Peppers, who turned 35 in January, has yet to miss a practice since signing with the Packers. Coach Mike McCarthy offered no timeline for either Matthews (knee) or Neal (abdomen) other than to say they're getting better.

As for Peppers' workload, McCarthy says injuries have no bearing on his reps.

"I really think our practice schedule takes care of that," McCarthy said. "In past training camp environments where you play a lot more football that would be the case. But we've got three practices, we've got a day off.

"Then this is our toughest stretch of training camp with three padded practices in a row. That really takes care of it."

Outside linebacker Adrian Hubbard (groin), running back John Crockett (ankle), tackle Vince Kowalski (concussion), and receivers Jared Abbrederis (concussion), Adrian Coxson (concussion) and Ricky Collins (heel) did not practice.

Cornerback Sam Shields missed the first hour of practice because of a dental appointment, but returned for the second half. McCarthy said there were no restrictions on running back Eddie Lacy, who split team reps with James Starks after sitting out the end of Tuesday's practice with foot soreness.

Still no-catch

NFL line judge Ron Marnucci and his crew are in Green Bay this week refereeing practices and Saturday's Family Night event.

They're also spending part of that time answering questions from players, coaches and media about rule changes for the upcoming season. One of this year's popular points of emphasis revolves around Dez Bryan's noncatch from the Packers' playoff game against Dallas in January.

For all its controversy, Marnucci said it was a pretty rudimentary decision. Whatever way you slice it, it's still not a catch.
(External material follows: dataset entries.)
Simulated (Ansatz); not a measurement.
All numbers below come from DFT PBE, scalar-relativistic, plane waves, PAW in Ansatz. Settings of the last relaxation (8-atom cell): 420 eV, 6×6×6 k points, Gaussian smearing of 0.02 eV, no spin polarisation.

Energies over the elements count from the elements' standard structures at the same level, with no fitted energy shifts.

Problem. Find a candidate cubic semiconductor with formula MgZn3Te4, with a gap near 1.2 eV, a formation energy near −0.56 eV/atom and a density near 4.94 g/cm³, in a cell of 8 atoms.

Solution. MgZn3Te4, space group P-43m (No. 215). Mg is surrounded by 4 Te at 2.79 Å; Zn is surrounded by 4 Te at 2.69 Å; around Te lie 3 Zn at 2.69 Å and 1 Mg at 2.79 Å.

"In the Dez Bryant play, he never really established himself as a runner," Marnucci said. "He was a receiver who caught the ball. Did he have both feet down? Absolutely. No doubt he had both feet down, but did his momentum take him to the ground? If you answer yes to his momentum taking him to the ground, when he hit the ground, he must maintain control of the football and obviously you saw it pop up. That's why it becomes an incomplete pass."